A monthly overview of recent academic research about Wikipedia and other Wikimedia projects, also published as the Wikimedia Research Newsletter.
In this research, presented at last month's OpenSym conference, Balderas and colleagues experimented with a MediaWiki wiki for British university students in a computer science course to turn in and collaborate on written assignments. They were interested in developing a pedagogical intervention to combat procrastination by students, which they describe as an "ethically questionable" behavior.
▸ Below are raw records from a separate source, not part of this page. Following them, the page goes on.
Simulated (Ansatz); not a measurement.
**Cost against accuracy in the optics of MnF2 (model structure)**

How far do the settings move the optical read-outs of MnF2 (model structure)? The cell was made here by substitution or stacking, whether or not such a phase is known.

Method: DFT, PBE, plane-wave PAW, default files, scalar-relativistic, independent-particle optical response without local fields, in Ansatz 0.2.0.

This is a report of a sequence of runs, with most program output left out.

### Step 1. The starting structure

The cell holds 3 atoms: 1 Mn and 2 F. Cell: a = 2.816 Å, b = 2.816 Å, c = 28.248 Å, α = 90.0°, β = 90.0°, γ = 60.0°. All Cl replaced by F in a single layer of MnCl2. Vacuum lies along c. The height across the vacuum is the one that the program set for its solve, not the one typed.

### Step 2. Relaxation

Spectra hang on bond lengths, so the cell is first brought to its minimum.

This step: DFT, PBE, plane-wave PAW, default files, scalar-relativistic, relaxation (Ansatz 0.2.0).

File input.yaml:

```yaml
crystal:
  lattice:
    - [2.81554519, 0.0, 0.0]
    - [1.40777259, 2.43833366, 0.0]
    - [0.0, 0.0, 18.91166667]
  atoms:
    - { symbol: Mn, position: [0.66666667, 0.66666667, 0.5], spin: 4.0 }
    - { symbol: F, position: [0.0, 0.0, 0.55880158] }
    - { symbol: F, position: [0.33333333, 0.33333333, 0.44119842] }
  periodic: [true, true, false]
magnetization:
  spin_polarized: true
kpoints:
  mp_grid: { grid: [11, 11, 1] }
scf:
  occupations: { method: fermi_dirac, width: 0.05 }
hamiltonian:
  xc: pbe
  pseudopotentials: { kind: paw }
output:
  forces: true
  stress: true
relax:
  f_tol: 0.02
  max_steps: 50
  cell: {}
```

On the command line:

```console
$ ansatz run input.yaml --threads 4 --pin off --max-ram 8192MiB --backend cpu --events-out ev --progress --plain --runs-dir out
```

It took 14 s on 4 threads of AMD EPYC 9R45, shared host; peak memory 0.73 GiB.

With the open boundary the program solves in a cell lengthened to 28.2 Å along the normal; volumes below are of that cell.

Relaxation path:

They created a new version of a six week software engineering course with the goal of reducing procrastination and evaluated it as an experiment comparing the time management and grade performance of students between two consecutive years of the course. In the first year, the students were to turn in their assignments all at once at the end of the course and were free to use whatever software they wished. In the second year, the students were trained in MediaWiki, used it to complete weekly assignments, and would be penalized for not finishing the work on time. This second group of students procrastinated less (in the first year 16% of students handed in late work, compared to only 4% in the second year) and achieved better grades (in the first year many more students received a 'B' than an 'A', but the opposite was true in the second year).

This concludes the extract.